No, the difficult and emotional transaction folks must consider is what would happen if the Mets dangled one of their two first basemen as a trade possibility?  How would folks, fans and anyone else with access to opinions about the team feel if all of the sudden Pete Alonso or Dom Smith were no longer donning orange and blue?  Despite Alfonso’s watered down 2020 season he’s still fondly remembered for his 50+ HR season as a rookie in 2019 as well as winning the HR Derby at the All Star Game.  

On the other side you have smiling Dom Smith who will work at first base, left field or DH to get into the lineup.  This past season he was a breakthrough which saw him do greater than 6 times the WAR rating of his Polar Bear teammate.  The one-year-younger Smith slugged .616, hit .316 and had an OPS of .993.  For a point of comparison, Mike Trout hit .281 with an inferior slugging percentage and an identical .993 OPS.  That’s pretty heady company.

So if you were to offer up a Dom Smith or a Pete Alonso to another club, you would pretty much be able to name your price for what you got in return.  However, would the trading of a 26 year old or 25 year old player who generate potentially the most fan affection by an offensive player since Mike Piazza was on the club, what would be an equitable deal?  


Tom Brennan said...

I saw this tweet from Steve Cohen: “Oh yeah, this is a difference-maker, and Carrasco is going to be also a real contributor. We’re so excited. ... Hopefully this is just the beginning of more good things to come.” So it sure seems more good things lie ahead.

I also read Buster Olney say that he believes the DH will happen in 2021. Sadly, the owners and players are clearly at odds right now, so getting agreement on this soon is not definite.

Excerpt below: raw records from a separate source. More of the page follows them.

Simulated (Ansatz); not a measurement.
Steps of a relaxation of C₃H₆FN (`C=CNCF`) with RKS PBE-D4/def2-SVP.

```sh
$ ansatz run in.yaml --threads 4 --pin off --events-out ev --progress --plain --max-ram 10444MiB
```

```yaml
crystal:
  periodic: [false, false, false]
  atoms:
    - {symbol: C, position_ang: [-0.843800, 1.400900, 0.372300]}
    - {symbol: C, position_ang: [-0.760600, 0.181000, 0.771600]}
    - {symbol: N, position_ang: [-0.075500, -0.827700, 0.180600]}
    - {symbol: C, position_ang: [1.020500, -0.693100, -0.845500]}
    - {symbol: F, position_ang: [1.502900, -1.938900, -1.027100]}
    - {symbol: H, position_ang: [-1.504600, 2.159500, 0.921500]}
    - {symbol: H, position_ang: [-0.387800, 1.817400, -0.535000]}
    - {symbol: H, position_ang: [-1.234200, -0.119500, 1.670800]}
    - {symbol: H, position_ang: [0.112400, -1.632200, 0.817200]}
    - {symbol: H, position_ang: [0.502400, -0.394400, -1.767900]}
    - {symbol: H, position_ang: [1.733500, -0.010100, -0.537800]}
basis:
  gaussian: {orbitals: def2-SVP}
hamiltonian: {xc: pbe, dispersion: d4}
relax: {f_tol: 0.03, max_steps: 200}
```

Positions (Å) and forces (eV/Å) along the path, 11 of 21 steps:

Pete and Dom are two of the Mets' most popular players. I can't see Cohen making fans unhappy by trading either. It would have to be overwhelming to happen. Smith was up 199 times. If he was up a full season # like 600 PAs, at last year's pace, he would have had 63 doubles, 30 HRs and 127 RBIs. And he has a strong 1B glove. Pete could hit 45 or more. How do you get rid of either?

Gary Seagren said...

These are the last 2 players I would even think of trading. In Met history offense has been notoriously offensive and now that we have an offense lets not screw it up even though I'd love to dump JF for a bag of balls. Also I am confident Steve and gang will do what needs to be done to complete the roster.

John From Albany said...

I just hope we don't ever again see an outfield of Dom in LF, Nimmo in CF and Conforto in RF

royhobbs7 said...

We may have to go with an OF of Dom in LF, Nimmo in CF and Conforto in RF for this season. As long as we sign a right-handed hitter who can effectively patrol CF as a late-innings replacement for Nimmo (who would move to LF and Dom to 1B in the 7th or 8th inning).

royhobbs7 said...

However, if there is a DH in the NL this year, it would necessitate the need to acquire an everyday CFer which would move Nimmo to LF, Dom to 1B and Pete to DH.
There doesn't seem to be any CFer available who would fit that bill, however. I don't want the Mets to spend upwards of $25 Mil for Springer because he may lose some of his ability to man CF by 2023. And to sign him for 5 years when he would only be a capable CFer for 2 years would not be the most efficient way to use Uncle Steve's resources.

Tom Brennan said...

royhobbsjr, I think even two years of Springer in CF would be useful. Let's say he signs 5 yr / $125MM, even if it pays out $25 million a year, I like to look at it that hopefully, the Mets would get 2 top years, worth about $35 million each, and then the remaining 3 years would cost us about $50 million, (25,20,15). So if we need to trade him in 3 years, even if still owed $50 million, hopefully, we will have gotten $90 million of the expected $125 million value by then. I know my value logic does not align with luxury tax #'s, but there it is, for what it is worth.

If he is worth 4 more wins in 2021 than JBJ, those 4 wins could be the difference between winning the division and getting a wild card. Big difference.

Rick Miller said...

Not a big believer in Dom’s ability.
Last year was a freak year for a lot of reasons and he had 199 ABs and was slipping even as that short season was ending. His swing is awful and long and he seems to be off balance lots of the time.
Good pitchers seem to dispatch him easily as he smiles all the way to the dugout.
And a talent evaluated on another team also worried about his future health and weather or not he would break down because he’s not a hard worker and would probably start putting weight back on.
On the other hand he seems to be a good teammate and clubhouse guy.
Everyone seems to like him. Which is nice. Time will tell.
I also think it’s a bad idea for Pete to not get his reps at 1st.
That’s how he gets better, no?
He was already much better than advertised before he arrived.
If a good trade was available (SP, CF), IMO, Dom could be a good choice to let go.
It would be hard for some. We all have our favorites.

Tom Brennan said...


Tom Brennan said...

Rick Miller, good points. I have two favorites...Pete and Dom. Despite sporadic playing time in 2019, Smith hit well. I don’t think his 2020 was a fluke. I think his career ascent tracks with that of former star Adrian Gonzalez. I hope both Pete and Dom can stay.